The story appears on

Page B10

October 20, 2011

GET this page in PDF

Free for subscribers

View shopping cart

Related News

Home » Feature » iDEAL

Unraveling the Burgundy mystique

THE second week of our wine education filming takes us on the road traveling south from Burgundy to Penedes, Spain. Reflecting on our past three days in Burgundy, France, I am reminded of the old saying, "Nothing is easy in Burgundy." Trying to explain the intricacies of Burgundy to my co-star Shanghai TV personality Sunny Pan and to the rest of the film crew has been a difficult endeavor of passion.

In other words, making Burgundy simple is exceedingly difficult.

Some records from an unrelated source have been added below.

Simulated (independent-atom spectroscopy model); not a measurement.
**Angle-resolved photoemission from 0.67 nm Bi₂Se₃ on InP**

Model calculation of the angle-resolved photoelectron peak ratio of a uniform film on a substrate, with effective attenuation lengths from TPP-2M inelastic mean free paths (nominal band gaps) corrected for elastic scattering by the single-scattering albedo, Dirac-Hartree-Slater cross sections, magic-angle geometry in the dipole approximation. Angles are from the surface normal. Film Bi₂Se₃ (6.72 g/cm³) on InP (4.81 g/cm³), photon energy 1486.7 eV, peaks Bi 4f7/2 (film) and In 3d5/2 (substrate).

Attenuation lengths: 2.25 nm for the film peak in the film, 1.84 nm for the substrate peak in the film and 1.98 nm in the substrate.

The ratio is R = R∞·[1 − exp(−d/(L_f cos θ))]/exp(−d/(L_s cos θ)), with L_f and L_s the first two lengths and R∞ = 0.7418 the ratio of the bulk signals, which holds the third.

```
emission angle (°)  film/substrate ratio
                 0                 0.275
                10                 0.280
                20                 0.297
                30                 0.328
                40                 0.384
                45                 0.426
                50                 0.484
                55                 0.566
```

Burgundy's climate is variable and the appellation system utterly confusing. The most important red wine grape, the Pinot Noir, is among the most difficult and sensitive varieties to cultivate and store; however, when things go right, the wines of Burgundy can be some of the most complex, intriguing and fragrant wines of the world.


Burgundy produces the greatest expressions of two of the world's most important varieties, Chardonnay for white wines and Pinot Noir for red wines and many wine connoisseurs consider Burgundy the most terrior-driven wine makers in the world.

When we compare the farmer-artist wine makers of Burgundy to the businessmen-gentlemen wine makers of Bordeaux, we commonly observe that when you shake the hand of the owner of a Bordeaux chateau it is clean and well-manicured while the hands of Burgundy owners are rough and have dirt under the nails.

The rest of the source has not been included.